Peel Away

Getting to the core of Interpol, one layer at a time

Interpol, with the Soft Moon 8 p.m. Monday, July 18, at House of Blues 308 Euclid Ave. Tickets: $29.50-$37.50 216-523-2583 houseofblues.com

Interpol albums are a lot like monoliths: uniform and massive rock formations carved from a singular vision.

The New York City band specializes in monuments of gloomy modern rock — like misfit sculptors Joy Division, the Cure, or Television — chiseling ominous overtures that are magnificently strange, forbidding, and complex. Last year's self-titled release is a towering example. The band's fourth full-length is a wall of sound housing molten slabs of art rock, goth punk, black metal, and shimmering pop. To appreciate it all, you'll have to pull back the layers, slowly and repeatedly.

"Our new album is not a first-listen record," guitarist Daniel Kessler says of Interpol. "It's probably not even a second- or third-listen record. It's a fifth-listen record. It's hard to identify with that same notion now, but people have always said that about us. They just don't really get us at first, but after a while, after four or five listens, they really start enjoying the music."

Listener reaction to Interpol has been across the board. The album received lukewarm critical and commercial response, but opinions of the band's murky style of music tend to evolve over time. Our Love to Admire is still revealing dark and whispered secrets, and that album (the group's third) was released in 2007. Maybe that's the reason Interpol tour for so long after they release each record: If they play it long enough, people will start to listen. They've already performed more than 70 shows this year.

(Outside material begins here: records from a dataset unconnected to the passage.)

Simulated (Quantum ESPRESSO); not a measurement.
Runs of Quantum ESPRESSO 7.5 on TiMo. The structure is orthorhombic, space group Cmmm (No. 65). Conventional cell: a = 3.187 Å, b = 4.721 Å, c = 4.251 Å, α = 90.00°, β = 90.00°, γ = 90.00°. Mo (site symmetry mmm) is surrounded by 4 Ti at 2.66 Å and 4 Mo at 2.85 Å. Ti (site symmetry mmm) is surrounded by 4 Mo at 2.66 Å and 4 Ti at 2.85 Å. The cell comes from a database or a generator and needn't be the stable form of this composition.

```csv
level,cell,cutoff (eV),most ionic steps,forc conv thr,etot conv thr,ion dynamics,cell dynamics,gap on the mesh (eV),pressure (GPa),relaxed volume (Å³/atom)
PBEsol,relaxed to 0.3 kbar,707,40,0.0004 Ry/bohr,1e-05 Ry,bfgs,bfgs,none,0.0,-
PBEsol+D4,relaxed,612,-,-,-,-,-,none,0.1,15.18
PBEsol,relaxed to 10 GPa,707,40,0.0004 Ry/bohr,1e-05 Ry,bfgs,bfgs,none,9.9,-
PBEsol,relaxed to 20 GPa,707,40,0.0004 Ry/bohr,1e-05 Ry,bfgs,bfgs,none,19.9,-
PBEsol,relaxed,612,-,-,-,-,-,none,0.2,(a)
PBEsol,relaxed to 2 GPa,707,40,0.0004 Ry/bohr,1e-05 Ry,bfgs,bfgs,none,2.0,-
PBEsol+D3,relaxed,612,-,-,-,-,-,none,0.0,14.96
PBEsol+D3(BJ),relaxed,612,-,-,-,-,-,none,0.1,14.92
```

The constant touring has added even more dimensions to their art. At the Coachella music festival in April, Interpol played their song "Lights" while projecting a typically weird cartoon made by David Lynch. "He's one of the greatest artists of our time," says Kessler. "You can't just say filmmakers, you have to say artists. He creates his own language in films."

Mysterious cinematic worlds like Twin Peaks and Lost Highway are good comparisons to Interpol's music. Both are full of dreamy imagery, meticulous sound design, and mysterious protagonists. Interpol's mystery rose out of New York's post-punk-revival scene in 1997. Dressed in suits and playing debonair, nocturnal alt-rock, the band refined its image as the glossy, good-looking children of outcasts like the Birthday Party, the Fall, and Echo & the Bunnymen.

Interpol is similarly slick and dark. Tracks like "Success," "Barricade," and "Try It On" are aerodynamic bursts of energy, giving the album more velocity than any other Interpol record. There are always a few familiar-sounding dirges here and there (stuffed mostly in the back near the end of the album), but most songs feel like the band is shedding weight, resulting in a bony and streamlined record. "It's the next logical step," says Kessler. "We've liberated these songs a bit, structure-wise. We may have more orchestration and keyboards, but we're also being sparser in our playing when it makes sense. [It's] indicative of a band going in the right direction."

The direction starts with Kessler. When it comes to creating Interpol's dark tapestry of chamber punk, he's usually the master tailor bringing the group its song ideas, in skeletal form, before they're fleshed out into sophisticated, well-dressed wolves. Kessler's guitar style is simple but aggressive, capable of creating luminous rainbows of sliding strings.

The songs are then carried forward by Paul Banks' howling, baritone vocals. Obsessing over themes like isolation, love, sex, pain, and regret, he channels the tragic ghost of Ian Curtis, snarling cryptic lyrics like "Thieves and snakes need homes" on the recent single "Barricade." That fragmented imagery intertwines with Interpol's serpentine rhythm section of bass, drums, and keyboards, creating a caravan of ornate patterns. When placed side by side on an album, each song connects and grows into a unifying crochet of musical accordance.

Interpol is a statement about the unison of that complete record. It challenges listeners to unravel the art behind a 45-minute musical experience. As world-famous rockers (they've opened stadium shows for U2), Interpol have a big say in the way they make their music. But as the digital arena widens, and the single replaces the very idea of an album, bands like Interpol are finding it harder and harder to recreate the feeling of listening to a complete work.

"When we put out our first album 10 years ago, the internet wasn't the primary source in which people bought music," says Kessler. "Back when I bought a record, you spent time with it. The records I'd buy, they'd sit by my stereo for a month. Eventually you'd just put it in, and you'd be like Dude, I fucking love this thing. I don't think we live in that time any more."